Keep in mind; this was a live debate, with a local audience. All of these women lived in the same area. There weren’t obvious differences in their appearances, or ages, or mannerisms, although there were significant differences in their views on sexual harassment (for obvious reasons). Also keep in mind that some of the claims being made were literally just objectively verifiable factual statements. It’s not like the disagreement was over whether others had objectifying thoughts about them because of their sex. The differences were about things like whether or not they are verbally catcalled while walking downtown. There’s got to be an actual fact about how likely the average woman is to be catcalled on a given street.

This is pretty hard to make sense of, and seems like the exact same phenomenon as what’s going on with my friend’s friend and I. People that should be living in similar worlds mentally feel like they are living in completely different worlds.

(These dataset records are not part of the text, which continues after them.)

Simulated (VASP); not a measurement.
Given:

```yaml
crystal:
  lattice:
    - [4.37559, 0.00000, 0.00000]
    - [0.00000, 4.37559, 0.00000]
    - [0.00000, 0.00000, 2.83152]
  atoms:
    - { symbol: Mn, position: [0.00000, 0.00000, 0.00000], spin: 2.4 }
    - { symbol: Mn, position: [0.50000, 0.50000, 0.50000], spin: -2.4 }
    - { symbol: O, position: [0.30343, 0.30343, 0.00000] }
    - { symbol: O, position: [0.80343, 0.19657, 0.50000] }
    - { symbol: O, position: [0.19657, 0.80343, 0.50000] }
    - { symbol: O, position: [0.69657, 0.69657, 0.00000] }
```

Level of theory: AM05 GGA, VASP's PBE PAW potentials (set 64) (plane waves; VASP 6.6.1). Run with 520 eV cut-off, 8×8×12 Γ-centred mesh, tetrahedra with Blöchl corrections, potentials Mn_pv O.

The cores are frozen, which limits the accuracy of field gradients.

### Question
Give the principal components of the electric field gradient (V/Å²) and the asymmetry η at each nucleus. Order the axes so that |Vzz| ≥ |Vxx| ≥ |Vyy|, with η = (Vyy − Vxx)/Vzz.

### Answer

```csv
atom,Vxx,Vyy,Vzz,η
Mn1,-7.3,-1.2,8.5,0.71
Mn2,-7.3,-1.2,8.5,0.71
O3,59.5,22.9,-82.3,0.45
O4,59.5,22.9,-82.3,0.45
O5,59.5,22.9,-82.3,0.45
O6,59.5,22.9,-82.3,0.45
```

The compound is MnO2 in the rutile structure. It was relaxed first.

One last example: I’ve had similar experiences with my sister. She is the same race as me (shocking, I know), with basically the same amount of exposure to the non-American side of our cultural heritage, has lived in the same city as me for most of our lives, and is not too different in age from me. But she talks about a strong sense of feeling discriminated against as a brown woman, and has described experiences of oppression that seem totally foreign to me.

Perhaps a component of all of this can be explained by incentives to exaggerate. This aligns with my sense that those that think they are oppressed hang around with social justice types. A lot of social justice culture seems to be devoted to jockeying for oppression points and finding ways to appear as unprivileged as possible. In a social circle in which one can gain social brownie points by being discriminated against, you would expect a general upwards pressure on the level of exaggeration that the average person uses in describing said discrimination.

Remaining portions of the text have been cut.